MCCAMMON: Abortion rights opponents say that tone characterized the George H.W. Bush presidency. Marjorie Dannenfelser is president of the anti-abortion rights group Susan B. Anthony List.
MARJORIE DANNENFELSER: He always toed the line. He always made the right choice when it comes to the pro-life question.
MCCAMMON: The Bush administration opposed federal funding for abortion and unsuccessfully urged the Supreme Court to overturn the Roe v. Wade decision that legalized the procedure nationwide in 1973. But that wasn't always Bush's position, says Jessie Hill, a law professor at Case Western Reserve University.
B. JESSIE HILL: His family and George H.W. Bush had real pro-choice cred.
MCCAMMON: Hill says Bush's father, Prescott Bush, was an early supporter of Planned Parenthood. And she notes in the late 1960s and early '70s, George H.W. Bush himself supported family planning as a congressman and an ambassador to the United Nations.
HILL: And he had never really been vocally anti-abortion either - if anything, had been pro-choice actually throughout his political career just until about the time that he ran as Ronald Reagan's running mate.

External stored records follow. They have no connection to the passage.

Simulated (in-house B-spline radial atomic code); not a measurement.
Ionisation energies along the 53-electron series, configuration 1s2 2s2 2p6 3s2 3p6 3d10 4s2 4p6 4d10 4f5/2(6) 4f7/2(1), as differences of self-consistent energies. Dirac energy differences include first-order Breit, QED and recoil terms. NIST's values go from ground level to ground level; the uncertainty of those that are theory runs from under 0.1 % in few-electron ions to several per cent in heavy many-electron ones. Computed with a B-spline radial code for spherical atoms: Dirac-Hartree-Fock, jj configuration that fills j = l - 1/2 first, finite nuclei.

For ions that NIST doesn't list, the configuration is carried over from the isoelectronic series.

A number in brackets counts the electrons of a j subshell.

MCCAMMON: When Bush ran for president in 1980, he took a moderate stance on abortion, opposing public funding without favoring an outright ban, says Mary Ziegler, a law professor at Florida State University.
MARY ZIEGLER: So for some time, there were lots of politicians that wanted to make room for people who were really neither pro-choice nor pro-life in either party or to find a kind of middle way politically when it came to abortion.
MCCAMMON: But in the post-Rowe era, abortion was becoming an increasingly partisan issue for both Republicans and Democrats. So when Bush signed on as Ronald Reagan's running mate, he embraced Reagan's more restrictive position. Reagan himself had made a similar shift since his time as California's governor when he'd supported expansions of abortion rights. Jerry Falwell Jr. is the son of the late Reverend Jerry Falwell, who was a leading figure in the Christian right at the time. He says some social conservatives were skeptical of Bush.
JERRY FALWELL JR: My father took the position that he was going to befriend him and try to move him off of center of some of those issues, and I think that's what happened.
MCCAMMON: Carin Robinson, a political scientist at Hood College in Maryland, says Bush's trajectory followed a larger movement within the GOP.
CARIN ROBINSON: It was a partisan shift, and candidates that wanted to be successful at that time within the Republican Party had to go with the flow, or they would not survive. And that was really solidified into the '80s and '90s as the Christian right became critical to the Republican Party's success in electoral politics.
MCCAMMON: A partisan shift, she says, that his son George W. Bush continued and that still characterizes American politics today. Sarah McCammon, NPR News.